So What’s It About?
Earth * Air * Water * Fire
These elements have sustained the peaceful people of Shaftal for generations, with their subtle powers of healing, truth, joy, and intuition.
But now, Shaftal is dying.
The earth witch who ruled Shaftal is dead, leaving no heir. Shaftal’s ruling house has been scattered by the invading Sainnites. The Shaftali have mobilized a guerrilla army against these marauders, but every year the cost of resistance grows, leaving Shaftal’s fate in the hands of three people: Emil, scholar and reluctant warrior; Zanja, the sole survivor of a slaughtered tribe; and Karis the metalsmith, a half-blood giant whose earth powers can heal, but only when she can muster the strength to hold off her addiction to a deadly drug.

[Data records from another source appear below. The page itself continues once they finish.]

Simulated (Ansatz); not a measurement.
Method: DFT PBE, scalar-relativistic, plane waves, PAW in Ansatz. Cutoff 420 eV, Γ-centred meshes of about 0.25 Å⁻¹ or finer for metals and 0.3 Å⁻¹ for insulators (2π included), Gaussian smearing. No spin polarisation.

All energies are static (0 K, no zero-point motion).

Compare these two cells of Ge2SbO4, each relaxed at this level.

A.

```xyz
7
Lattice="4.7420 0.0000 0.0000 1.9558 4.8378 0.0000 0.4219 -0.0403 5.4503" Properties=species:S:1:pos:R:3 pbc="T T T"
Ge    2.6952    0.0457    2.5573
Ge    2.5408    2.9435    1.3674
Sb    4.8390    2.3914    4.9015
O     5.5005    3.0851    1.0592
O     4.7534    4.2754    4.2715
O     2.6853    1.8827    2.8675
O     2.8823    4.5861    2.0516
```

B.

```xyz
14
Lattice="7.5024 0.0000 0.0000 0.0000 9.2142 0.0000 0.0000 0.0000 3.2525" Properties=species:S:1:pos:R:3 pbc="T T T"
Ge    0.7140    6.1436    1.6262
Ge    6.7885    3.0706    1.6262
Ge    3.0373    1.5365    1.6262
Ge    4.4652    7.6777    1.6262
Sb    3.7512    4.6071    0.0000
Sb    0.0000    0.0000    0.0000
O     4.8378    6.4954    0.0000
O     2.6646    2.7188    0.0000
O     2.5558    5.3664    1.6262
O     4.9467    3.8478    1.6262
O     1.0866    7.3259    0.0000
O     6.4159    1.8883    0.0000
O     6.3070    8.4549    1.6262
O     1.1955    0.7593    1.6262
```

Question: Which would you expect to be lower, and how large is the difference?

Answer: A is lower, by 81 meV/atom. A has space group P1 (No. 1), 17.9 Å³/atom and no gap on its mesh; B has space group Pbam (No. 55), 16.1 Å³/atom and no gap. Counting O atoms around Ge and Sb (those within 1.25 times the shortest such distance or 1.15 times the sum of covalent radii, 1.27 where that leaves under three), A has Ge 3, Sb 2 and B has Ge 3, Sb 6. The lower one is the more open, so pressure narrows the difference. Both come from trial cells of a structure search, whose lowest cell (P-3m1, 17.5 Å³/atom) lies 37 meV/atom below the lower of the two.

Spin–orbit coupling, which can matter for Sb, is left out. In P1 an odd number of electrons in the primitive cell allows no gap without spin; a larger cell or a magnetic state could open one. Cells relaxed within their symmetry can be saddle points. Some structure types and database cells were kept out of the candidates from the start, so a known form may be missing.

Separately, all they can do is watch as Shaftal falls from prosperity into lawlessness and famine. But if they can find a way to work together, they just may change the course of history.
What I Thought
This was one of the books I enjoyed the least for my r/fantasy bingo challenge for 2023. I think someone who is better at analyzing writing structure and prose might be able to make a stronger case for why this is than me, but one of my biggest challenges with the book was how strange the writing felt to me. It’s not that the prose is terrible or that there are grammatical errors, but there is just something about the flow word-to-word/sentence-to-sentence and the nature of the details included that makes each scene feel somehow unfocused, stilted, and vague.
This also applies on a chapter-to-chapter basis, where transitions often feel odd and abrupt. There is a fair amount of perspective-jumping, and one notorious (to me!) chapter opens with a paragraph from Emil, another from “the farmers,” a third from an unnamed character we haven’t been introduced to yet, and a final paragraph from Norina, a side character. There are also some very jarring time jumps. After the coup in the beginning of the book, we skip ahead to 8 years later then to 15 years later. We also miss a chunk of time after Zanja’s escape from prison to her joining Emil’s company of soldiers.
There are also some odd decisions about what pieces of world-building are and are not emphasized. We know what fire logic is, for example, but we get only a minute amount of information about the other elemental powers and what they do. Mabin, the leader of the Shaftal Rebellion, is introduced at the start of the book and then isn’t mentioned a single time until she reappears halfway through the book, at which point she becomes a major antagonist.
Another problem for me is that the characters do not feel like well-developed individuals with interiority because of the amount of narrative distance from them, the disjointed, awkward way dialogue is written and the lack of any clear development or introspection. They have universally been through horrific life experiences, but the effects remain somewhat vague, and while some characters like Zanja end the book in a much better place, the process by which that happens remains almost entirely unexplored and unstated by the book.
There are two romantic relationships between major characters by the end of the book, and both of these occur very spontaneously with little development. A found family also emerges by the end of the book, which is mostly shown through a lot of mildly unfunny banter, but this feels pretty unearned and even somewhat bizarre when Norina’s recent attempt to kill Zanja is brushed off, more or less, and characters such as Annis and Karis’s beloved raven get murdered and are then never mentioned again for the rest of the book.
I personally don’t enjoy stories that rely on convenience to progress, and that is very much the case here. Characters nearly always make decisions based on their “fire logic” intuition, the mystical connections between them, glyph cards (like tarot cards), prophetic foresight, or Karis’s talking prescient raven. There is also a lot of repetition in the plot where people get horribly wounded, magically healed, captured, and rescued multiple times.
The result of all this is that SO much feels like it is being left unspoken/unexplored, but not in a deliberately subtle or skilled way that lets the reader effectively read between the lines. It all just ends up feeling wooden and disjointed in a manner that I’ve never quite encountered before.
Overall, this was a frustrating reading experience with very little that worked for me.